Print-Rite Customers Agree to Meet with US Customs

Lawyers working with Print-Rite in the U.S. have set up meetings between customers and Customs authorities in Long Beach California this week.

In an exclusive interview, Steven Adkins—a trial lawyer specializing in Section 337 investigations before the United States International Trade Commission and at U.S. Customs—has told Recycling Times, Print-Rite has taken actions to care for their U.S. customers, and to ensure supplies are not disrupted, following the recent Canon GEO.

According to Adkins, “Print-Rite has came up with a different product, obtained a US patent on that product, and got a risk-free clearance for its new product so that Customs will not seize the Print-Rite No-Twist™ product.” He added, “The details of the clearance cannot be discussed because of Print-Rite’s confidentiality obligations.”

Adkins explains Print-Rite has done something quite unusual in delivering what he calls a very “iron-clad,” no-risk solution for their customers who sell product into the United States. “To our knowledge, Print-Rite is the only one that has this level of clearance. So long as the customer brings in Print-Rite’s No-Twist™ patented product neither Customs nor the importer will be subject to a lawsuit from Canon concerning such products. As a careful lawyer I do not usually say “iron-clad”, but in this particular case Print-Rite has an “iron-clad” clearance. No one has any risk of being sued if they import the Print-Rite’s No-Twist™ gear products.”

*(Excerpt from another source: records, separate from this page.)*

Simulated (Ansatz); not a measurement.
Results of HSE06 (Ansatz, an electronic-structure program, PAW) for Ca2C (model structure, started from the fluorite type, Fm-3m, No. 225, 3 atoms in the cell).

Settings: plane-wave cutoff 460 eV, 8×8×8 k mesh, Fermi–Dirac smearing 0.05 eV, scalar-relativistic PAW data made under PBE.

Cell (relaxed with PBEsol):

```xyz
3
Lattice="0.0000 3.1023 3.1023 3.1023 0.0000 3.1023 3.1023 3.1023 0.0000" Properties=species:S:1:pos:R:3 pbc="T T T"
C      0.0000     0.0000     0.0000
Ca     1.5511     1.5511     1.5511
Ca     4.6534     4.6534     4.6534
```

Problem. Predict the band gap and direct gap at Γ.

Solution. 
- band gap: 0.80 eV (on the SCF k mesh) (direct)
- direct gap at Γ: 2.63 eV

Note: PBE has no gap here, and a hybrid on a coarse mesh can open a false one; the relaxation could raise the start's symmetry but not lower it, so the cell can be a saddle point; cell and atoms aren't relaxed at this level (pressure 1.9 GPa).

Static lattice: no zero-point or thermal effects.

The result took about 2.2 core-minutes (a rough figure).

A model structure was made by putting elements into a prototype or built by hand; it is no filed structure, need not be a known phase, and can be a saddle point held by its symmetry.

Adkins first met with Customs officials in Washington DC, as well as at Long Beach, California where he presented Print-Rite’s No-Twist™ products and gave a presentation concerning the customers, their products and their packaging.

Then Customs asked to meet face-to-face with Print-Rite’s customers. “That’s what we finished doing this week”, Adkins says. “We had customers fly across the country to come in and meet with Customs officials and provide them the information they needed, so they could continue their importations.”

Customs and Print-Rite customers had intense meetings but according to Adkins, Customs found them very useful. “Six-to-ten officials around the country from JFK Airport in New York to San Diego, El Paso, Memphis, Chicago, also listened in to a telephone conference we had with each of the customers.”

The Customs’ messages to Print-Rite’s customers were very clear. Adkins told Recycling Times “So long as our customers are bringing in the Print-Rite No-Twist™ gear product, there is no issue.” But Customs also warned “they would have to consider any other types of products being imported [from other offshore suppliers] before any clearance could be given.  They advised that even if given a clearance [on these other products], should Canon disagree with Customs’ decision, Canon can sue Customs, the importer, or both, in a court in the United States.”

In Adkins view, Customs has been very receptive to having people come in and meet with them. “We’ve done approximately 50 of these investigations and we’ve taken experts in to teach Customs about the technology when we are working to enforce an ITC exclusion order.  We have also met with Customs to educate them on what not to seize under an ITC exclusion order.”

Adkins says Canon obtained a very broad general exclusion order from the ITC, which could affect tens, if not hundreds, of companies around the world. As is the case with all general exclusion orders, he says, any company or person importing relevant products is sued, even if they were not named in the ITC complaint.  “And that’s what’s happened here: Canon got an order that shuts everyone in the world out of this market, even if they were not listed on the ITC complaint.”

Print-Rite says evidence of their respect for IP rights is illustrated in the Canon case. After becoming aware of Canon’s patents years ago, they decided to work around them and come up with its own solution. Canon’s patents, according to Adkins, motivated Print-Rite to come up with a different, innovative technology that allowed the US Patent Office to grant Print-Rite a patent on its own product. Adkins concludes, “So the system worked the way it should in this respect.”